Last week, Tempe pastor Steven Anderson became the first person ever to be banned from Ireland. The hate-spewing, Holocaust-denying preacher already has been banned from the United Kingdom, the Netherlands, South Africa, and Canada, among others, but here in Arizona, his strip-mall-based Faithful Word Baptist Church holds three meetings a week and claims to have 300 members.
Anderson's plans to preach to a congregation in Dublin on May 26 sparked immediate backlash, with over 14,000 people signing a petition to “prevent American hate-pastor Steven Anderson from preaching in Ireland.” On May 12, Ireland's minister for justice signed an exclusion order barring Anderson from entering the country. Here are some excerpts from Phoenix New Times articles that explain why the people of Ireland want to keep Anderson out:
1. He praised the Pulse nightclub shooting in Orlando for leaving "50 less pedophiles in this world."
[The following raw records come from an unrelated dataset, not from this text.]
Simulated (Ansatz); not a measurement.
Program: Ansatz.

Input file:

Wacko Tempe preacher Steven Anderson never misses an opportunity to spew hate and homophobia, so it's hardly a surprise to find him capitalizing on the [June 2016] massacre at a gay nightclub in Orlando, Florida, where a gunman killed 49 and wounded 53 more...
Anderson, who in his sermons and online rants previously has called for the death of President Obama and the execution of all gays, took to YouTube ... to opine on what he called "the bright side" of the horrific event: that the victims, whom he called "50 sodomites," are no longer among the living.
"The good news is there are 50 less pedophiles in this world," Anderson, pastor of Tempe's Faithful Word Baptist Church, says in the video. "Because these homosexuals are a bunch of disgusting perverts and pedophiles. That's who was [sic] the victim here — a bunch of just disgusting homosexuals at a gay bar."
2. He also hates Jewish people and has called the Holocaust a "hoax."
Anderson is all about bashing the Jews on YouTube, where he posts hate-filled sermons with such snappy titles as "The Jews and Their Lies," "Jews Are Anti-Christs," "Christ-Rejecting Jews Are Children of the Devil," "The Jews Are Our Enemies," and the ever-popular, "The Jews Killed Jesus."
The not-so-good pastor's current project Marching to Zion apparently will tackle similar themes and has him collaborating with conspiracy theory-loving filmmaker Paul Wittenberger, a favorite of moonhowler extraordinaire Alex Jones.
Sure, anti-Semites and their icky, self-made films are a dime a dozen on the Internet. But Anderson's drawn the attention of the Anti-Defamation League, in part by scoring the unwitting participation of four Phoenix area rabbis, one of whom is a Holocaust survivor.
3. He not only prayed for the death of President Obama, he also inspired one of his followers to show up at an Obama rally in Phoenix with a loaded AR-15.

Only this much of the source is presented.